If you are looking to scrape Google Images, we already have a blog post that covers it.

Google Lens is known for it’s mobile app, widely available on iOS and Android. It’s popular because of the image recognition functionality which provides information and context about objects, text, and landmarks captured by a smartphone camera. It can identify and translate text, recognize plants and animals, provide information about products, and more, making it a valuable tool for visual search and augmented reality experiences.

On the other hand, Google Lens web version is a great tool for reverse searching an image. The search results could contain the knowledge graph of the subject, similar images that can be seen on the internet, and a great feature to find image sources.

Example search results of a giraffe image:

Google Lens search for giraffe. It results include other species of giraffe, a knowledge graph and a collection of similar images

Unlike similar images, which generally display giraffe images, the image sources feature is a great tool for showing the exact images that have been posted on the internet. The same angle, the same color, the same pose and etc, or at least something pretty close.

Here is a walkthrough on accessing the image sources page:

0:00
/0:21

Google Lens search for giraffe photo (Using Chrome on a Mac)

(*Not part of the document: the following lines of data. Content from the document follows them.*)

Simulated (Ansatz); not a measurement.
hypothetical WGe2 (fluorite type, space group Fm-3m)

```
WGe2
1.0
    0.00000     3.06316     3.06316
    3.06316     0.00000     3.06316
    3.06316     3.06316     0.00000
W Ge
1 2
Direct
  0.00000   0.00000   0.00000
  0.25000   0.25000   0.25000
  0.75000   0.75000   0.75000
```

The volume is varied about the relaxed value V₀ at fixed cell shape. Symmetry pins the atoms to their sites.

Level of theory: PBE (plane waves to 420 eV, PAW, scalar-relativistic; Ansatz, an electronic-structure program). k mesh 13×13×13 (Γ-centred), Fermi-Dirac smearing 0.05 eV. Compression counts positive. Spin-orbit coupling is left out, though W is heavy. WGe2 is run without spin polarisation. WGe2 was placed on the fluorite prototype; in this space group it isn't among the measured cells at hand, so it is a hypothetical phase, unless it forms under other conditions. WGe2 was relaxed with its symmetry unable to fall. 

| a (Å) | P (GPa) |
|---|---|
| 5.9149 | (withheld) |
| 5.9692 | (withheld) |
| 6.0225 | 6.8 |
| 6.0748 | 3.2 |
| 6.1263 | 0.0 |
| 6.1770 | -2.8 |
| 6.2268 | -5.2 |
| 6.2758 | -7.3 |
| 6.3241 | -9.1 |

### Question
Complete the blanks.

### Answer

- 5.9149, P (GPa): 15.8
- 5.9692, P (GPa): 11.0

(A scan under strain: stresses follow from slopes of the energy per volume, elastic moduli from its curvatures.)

At SerpApi, we have introduced a new Google Lens Image Sources API that enables you to scrape results from the Google Lens image sources page. We have a playground for the API that you can test out. In the rest of this article, we will demonstrate how to use the API to scrape Google Lens image sources page.

Why use an API?

  • No need to create a parser from scratch and maintain it.
  • Bypass blocks from Google: solve CAPTCHA or solve IP blocks.
  • No need to pay for proxies, and CAPTCHA solvers.
  • Don't need to use browser automation.

SerpApi takes care of everything mentioned above with fast response times under ~2.47 seconds (~1.33 seconds with Ludicrous speed) per request. The result is a well structured data in JSON with only a single API call.

Response times and success rates are shown under the SerpApi Status page.

Full code in Javascript

Panda | Panda in China | George Lu | Flickr
https://live.staticflickr.com/8288/7708872342_b3b3b95813_b.jpg

This is the image we will be using for the demonstration. A cute little panda 🐼.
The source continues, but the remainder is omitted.